Understanding SQL Indexes - {recursion}

Getting the basics

If you believe in ‘Manners maketh Man’; then you would agree when I say ‘Indexes maketh the Query in SQL’. In this post, I plan discuss the most basic types of indexes available - clustered and nonclustered. I also plan to show with examples on how they work, individually and together and compare each case to the real world.

Sugar, spice and everything nice

Lets consider a table which stores information of a Phone Book. It would be safe to assume the following columns - first name, last name and number.

USE [Playground]
GO

CREATE TABLE [dbo].[Phonebook](
	[FirstName] [varchar](50) NULL,
	[LastName] [varchar](50) NULL,
	[Number] [varchar](50) NULL
) ON [PRIMARY]

Insert some dummy data into the table, or you can head over to Mockaroo to download the insert script.

We shall now execute some queries and get an understanding of what’s happening by examining the execution plan.

Find all the numbers with first name ‘Michael’

Select * from Phonebook where firstname = 'Michael'

TableScan

Taking a look at the execution plan, we can see that a full table scan is required to get the result. A seek means only a set of rows are read from the table and not all rows. A scan means all the rows of the table are read.

For a moment - let’s think about an actual phone book. We would have to go through the whole book, to make sure we have ALL the numbers with last name ‘Michael’. There is no way of making sure we have ALL the required numbers without going through the whole book. Imagine going through each and every name in the phonebook to find out a few names!

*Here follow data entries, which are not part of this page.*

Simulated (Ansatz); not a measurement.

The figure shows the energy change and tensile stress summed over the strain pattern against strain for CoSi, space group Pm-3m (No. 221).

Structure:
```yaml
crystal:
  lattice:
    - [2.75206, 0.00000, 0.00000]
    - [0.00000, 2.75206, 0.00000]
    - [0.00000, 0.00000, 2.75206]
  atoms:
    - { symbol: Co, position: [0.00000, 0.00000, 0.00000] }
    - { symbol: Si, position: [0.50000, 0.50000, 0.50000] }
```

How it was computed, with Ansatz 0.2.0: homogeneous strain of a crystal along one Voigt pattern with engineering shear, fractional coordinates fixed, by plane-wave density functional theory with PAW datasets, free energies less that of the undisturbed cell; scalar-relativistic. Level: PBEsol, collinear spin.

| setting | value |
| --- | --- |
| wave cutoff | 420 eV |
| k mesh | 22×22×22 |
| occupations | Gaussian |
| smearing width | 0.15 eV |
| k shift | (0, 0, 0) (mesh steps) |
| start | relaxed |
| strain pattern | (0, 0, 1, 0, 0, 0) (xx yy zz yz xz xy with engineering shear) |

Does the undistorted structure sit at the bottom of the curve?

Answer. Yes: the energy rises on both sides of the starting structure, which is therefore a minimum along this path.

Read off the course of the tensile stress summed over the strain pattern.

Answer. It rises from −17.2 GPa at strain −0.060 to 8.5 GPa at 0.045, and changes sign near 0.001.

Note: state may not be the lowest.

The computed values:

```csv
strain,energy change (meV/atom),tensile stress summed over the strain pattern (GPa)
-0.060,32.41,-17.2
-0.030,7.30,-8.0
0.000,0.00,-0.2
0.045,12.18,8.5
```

A book without an index is useless, unless its a small one with few pages. An index helps us find what we are looking for quickly, if used in the right way. Just like the index of a phone book, the table index is a data structure that holds information regarding the table’s data.

Nonclustered Indexes

Definition: “Nonclustered indexes have a structure separate from the data rows. A nonclustered index contains the nonclustered index key values and each key value entry has a pointer to the data row that contains the key value.”

Lets start by creating a nonclustered index on the table, on the columns last name and first name.

create nonclustered index IX_LastName_FirstName on Phonebook (LastName,FirstName)

This will create the index, with lastname and firstname columns as key columns.

In the real world scenario, imagine having a separate handbook as an index. This index book will have information about the numbers in the actual phone book.

Get all entries with last name ‘Reynolds’ and first name ‘Willie’

select * from Phonebook where lastName = 'Reynolds' and firstname = 'Willie'

Non clustered seek and lookup

The execution plan shows that there is an index seek, with an RID lookup.

Since we have created an index which includes lastname and firstname as the key, the sql query optimizer can find values for firstname and lastname columns in the index itself. RID lookup : Our current index includes values for lastname and firstname only. Since we are selecting all the columns in the query, the values for number column aren’t present in the index. This is where the pointers to the data rows of the table come into play. If the query optimizer cannot find all the data required by the query, it makes a visit(lookup) to the actual table.

Lookups can be ignored for small tables, but they can degrade the query performance for very large tables. How do we avoid this lookup?

Add the number column as an included column to the nonclustered index. What this means is the values for the number column will also be present as a part of the index.
Modify the query to fetch only those columns which are present in the index.

if we just fetch the names select lastname,firstname from Phonebook where lastName = ‘Reynolds’ and firstname = ‘Willie’

We can see that an index seek is sufficient! This is because we are looking for the last name and first name only, which are already present in the index, so a lookup on the table is not required.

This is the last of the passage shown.